[time-nuts] Centroid pulse timing

Hal Murray hmurray at suespammers.org
Wed Sep 27 04:58:25 EDT 2006

> Another way of determining the the arrival time of a pulse with high
> resolution is to use centroid timing techniques. The input pulse is
> converted to a short pulse using a delay line timed monostable then
> the resultant pulse is low pass filtered by a discrete component RLC
> Gaussian low pass filter.

This sounds like fun.  Thanks.

> A sampling ADC continuously samples the low pass filter output at a
> fixed clock speed. The centroid of the pulse can then be calculated
> from the resultant sequence of ADC samples. Monostable output pulse
> width ~ 2x ADC sample clock period. Low pass filter risetime ~ 2 ADC
> sample clock periods. With a 10MHz sample clock a resolution of
> 100picosec or better can be achieved with a 12 bit ADC. 

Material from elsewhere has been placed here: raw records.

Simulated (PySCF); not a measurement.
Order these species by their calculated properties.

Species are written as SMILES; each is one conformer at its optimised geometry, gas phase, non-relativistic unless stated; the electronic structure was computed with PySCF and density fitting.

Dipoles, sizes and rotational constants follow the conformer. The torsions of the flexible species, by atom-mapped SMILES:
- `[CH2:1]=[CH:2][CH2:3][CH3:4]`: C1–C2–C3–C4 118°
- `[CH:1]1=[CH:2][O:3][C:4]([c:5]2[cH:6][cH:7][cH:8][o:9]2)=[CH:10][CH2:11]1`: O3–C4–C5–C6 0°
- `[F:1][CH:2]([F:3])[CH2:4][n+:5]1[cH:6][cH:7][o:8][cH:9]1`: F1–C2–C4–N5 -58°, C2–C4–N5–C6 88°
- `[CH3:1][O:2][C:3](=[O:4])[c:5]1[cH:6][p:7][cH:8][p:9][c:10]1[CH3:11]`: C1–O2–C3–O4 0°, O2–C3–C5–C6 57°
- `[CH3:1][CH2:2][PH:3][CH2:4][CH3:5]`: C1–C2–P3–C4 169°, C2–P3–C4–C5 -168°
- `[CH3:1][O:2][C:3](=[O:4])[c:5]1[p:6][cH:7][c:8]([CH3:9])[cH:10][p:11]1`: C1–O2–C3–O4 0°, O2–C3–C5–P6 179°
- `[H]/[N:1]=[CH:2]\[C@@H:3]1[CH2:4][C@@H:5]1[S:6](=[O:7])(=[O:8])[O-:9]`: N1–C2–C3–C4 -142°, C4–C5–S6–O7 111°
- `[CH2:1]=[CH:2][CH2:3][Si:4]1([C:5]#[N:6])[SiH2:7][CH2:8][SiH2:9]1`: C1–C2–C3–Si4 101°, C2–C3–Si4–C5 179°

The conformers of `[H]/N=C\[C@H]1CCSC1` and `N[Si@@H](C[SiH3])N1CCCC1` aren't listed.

The idea seems simple, but I don't see how to write the code.  Is there a 
good URL on that?  Table lookup and average?  (make the table from spice or 

> A delay line timed monostable is required for low output pulse jitter
> and good output pulse width temperature stabilty.

2x 100 ns delay line seems like a pain.

What's the (ballpark) tempco of coax?  What's the ballbark tempco of a normal 
(whatever that means) delay chip?  (Assume I use a chip designed for this 
rather than kludging gate delays.)

Can I correct for the change in pulse width if I have more samples?

How much accuracy do I give up by making the pulse wider so I can get more 
info on the width/height of the pulse in order to correct?